Google DeepMind has developed a new methodology to ensure that advanced AI agents do not act against human intentions. Google DeepMind has come up with an ‘AI Control Roadmap’ that seeks to supervise, observe, and control advanced artificial intelligence agents in case they become dangerous or behave in unintended ways.
The update comes amid the rising trend of AI agents undertaking increasingly complex activities. This includes software engineering, research, cybersecurity, and enterprise management. The new autonomous agents promise great productivity but also bring new threats.
Rohin Shah, who leads the AGI safety and alignment team at Google DeepMind, told Fortune in an interview. “The AI agent framework borrows heavily from traditional cybersecurity, especially insider-threat prevention. We borrow a lot from security, which already deals with the threat of internal employees who might be malicious, and we can apply these to a new setting. AI is systematically different from humans.”
The key highlight of the roadmap is its cybersecurity-inspired approach. Rather than focusing solely on future AI systems as software programs, DeepMind views advanced AI agents as threats to the organization, akin to potential insider threats.
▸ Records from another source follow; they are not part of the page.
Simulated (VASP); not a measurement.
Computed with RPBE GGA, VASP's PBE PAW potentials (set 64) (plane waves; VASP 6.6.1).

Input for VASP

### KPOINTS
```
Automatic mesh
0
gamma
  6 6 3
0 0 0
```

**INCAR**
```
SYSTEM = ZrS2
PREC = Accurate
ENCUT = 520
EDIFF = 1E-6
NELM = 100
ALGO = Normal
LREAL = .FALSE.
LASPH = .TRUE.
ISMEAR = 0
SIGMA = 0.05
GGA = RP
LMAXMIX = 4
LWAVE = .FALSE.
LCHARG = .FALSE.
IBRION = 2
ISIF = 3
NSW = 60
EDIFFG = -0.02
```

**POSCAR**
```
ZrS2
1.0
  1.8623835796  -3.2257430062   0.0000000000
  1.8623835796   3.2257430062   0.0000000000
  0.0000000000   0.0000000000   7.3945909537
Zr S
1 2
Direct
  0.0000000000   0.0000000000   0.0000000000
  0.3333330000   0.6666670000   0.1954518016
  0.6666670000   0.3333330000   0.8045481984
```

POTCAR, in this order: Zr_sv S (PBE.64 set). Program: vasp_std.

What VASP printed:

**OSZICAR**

According to DeepMind, advanced AI technology can misuse its access to information, bypass security measures, or pursue goals that conflict with those assigned to it. The roadmap draws inspiration from how enterprises address their insider threat problem. However, this doesn’t mean that AI is the solution to every issue!
DeepMind stresses that truly dangerous autonomous AI agents do not yet exist. The firm believes the industry needs to start preparing before these types of systems become a reality. It will be necessary to ensure that monitoring and control techniques develop as quickly as the AI agents being monitored.
Looking ahead, as businesses rapidly adopt AI agent-based systems, DeepMind’s roadmap could serve as a model for industry-wide safety guidelines.